\name{TaylorSpline}
\alias{TaylorSpline}
\alias{TaylorSpline.fd}
\alias{TaylorSpline.fdPar}
\alias{TaylorSpline.fdSmooth}
\alias{TaylorSpline.dierckx}
\title{
  Taylor representation of a B-Spline
}
\description{
  Convert B-Spline coefficients into a local Taylor series
  representation expanded about the midpoint between each pair of
  distinct knots.
}
\usage{
TaylorSpline(object, ...)
\method{TaylorSpline}{fd}(object, ...)
\method{TaylorSpline}{fdPar}(object, ...)
\method{TaylorSpline}{fdSmooth}(object, ...)
\method{TaylorSpline}{dierckx}(object, ...)
}
\arguments{
  \item{ object }{
    a spline object, e.g., of class 'dierckx'.
  }
  \item{...}{ optional arguments }
}
\details{
  1.  Is \code{object} a spline object with a B-spline basis?  If no,
  throw an error.

  2.  Find \code{knots} and \code{midpoints}.
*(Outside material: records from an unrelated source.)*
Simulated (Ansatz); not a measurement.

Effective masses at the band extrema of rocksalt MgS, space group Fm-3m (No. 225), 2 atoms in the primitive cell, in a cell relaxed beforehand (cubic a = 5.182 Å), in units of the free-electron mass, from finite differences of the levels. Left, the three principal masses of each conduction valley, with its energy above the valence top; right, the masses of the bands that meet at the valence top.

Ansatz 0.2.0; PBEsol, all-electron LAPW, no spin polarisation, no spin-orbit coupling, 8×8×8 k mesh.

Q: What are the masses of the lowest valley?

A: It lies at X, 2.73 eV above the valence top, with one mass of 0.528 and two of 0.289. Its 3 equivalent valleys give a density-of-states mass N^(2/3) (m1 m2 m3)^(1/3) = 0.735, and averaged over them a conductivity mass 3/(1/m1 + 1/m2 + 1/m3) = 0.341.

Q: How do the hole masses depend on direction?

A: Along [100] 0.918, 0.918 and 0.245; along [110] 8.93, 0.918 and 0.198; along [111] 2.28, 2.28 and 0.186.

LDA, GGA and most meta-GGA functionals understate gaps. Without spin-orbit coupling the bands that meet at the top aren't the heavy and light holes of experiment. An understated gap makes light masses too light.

  3.  Obtain coef(object).

  4.  Determine the number of dimensions of coef(object) and create
  empty \code{coef} and \code{deriv} arrays to match.  Then fill the
  arrays.
}
\value{
  a list with the following components:

  \item{knots}{
    a numeric vector of knots(object, interior=FALSE)
  }
  \item{midpoints}{
    midpoints of intervals defined by unique(knots)
  }
  \item{coef}{
    A matrix of dim = c(nKnots-1, norder) containing the coeffients of
    a polynomial in (x-midpoints[i]) for interval i, where nKnots =
    length(unique(knots)).
  }
  \item{deriv}{
    A matrix of dim = c(nKnots-1, norder) containing the derivatives
    of the spline evaluated at \code{midpoints}.
  }
%    \item{Min, Max}{
%      matrices with one row for each segment giving \code{x} at which
%      local extreme are found, with the corresponding function values.
%      If a local minimum or maximum is not achieved in that interval,
%      then that row of Min or Max is NA.
%
%      If the minimum is achieved at multiple locations in an interval,
%      the smallest such \code{x} value is returned.  Similarly, if the
%      maximum is achieved at multiple locations, the largest such
%      \code{x} is returned.
%    }
}
\author{ Spencer Graves }
\seealso{
  \code{\link{fd}}
  \code{\link{create.bspline.basis}}
}
\examples{
##
## The simplest b-spline basis:  order 1, degree 0, zero interior knots:
##       a single step function
##
library(DierckxSpline)
bspl1.1 <- create.bspline.basis(norder=1, breaks=0:1)
# ... jump to pi to check the code
fd.bspl1.1pi <- fd(pi, basisobj=bspl1.1)
bspl1.1pi <- TaylorSpline(fd.bspl1.1pi)
\dontshow{
bsp1.1ref <- list(knots=0:1, midpoints=0.5,
  coef=array(pi, dim=rep(1, 3), dimnames=list(NULL, 'b0', 'reps 1')),
  deriv=array(pi, dim=rep(1, 3), dimnames=list(NULL, 'D0', 'reps 1')) )
class(bsp1.1ref) <- "Taylor"
stopifnot(all.equal(bspl1.1pi, bsp1.1ref))
}

##
## Cubic spline:  4  basis functions
##
bspl4 <- create.bspline.basis(nbasis=4)
plot(bspl4)
parab4.5 <- fd(c(3, -1, -1, 3)/3, bspl4)
# = 4*(x-.5)
TaylorSpline(parab4.5)

##
## A more realistic example
##
data(titanium)
#  Cubic spline with 5 interior knots (6 segments)
titan10 <- with(titanium, curfit.free.knot(x, y))
(titan10T <- TaylorSpline(titan10) )

}
\keyword{ smooth }
\keyword{ manip }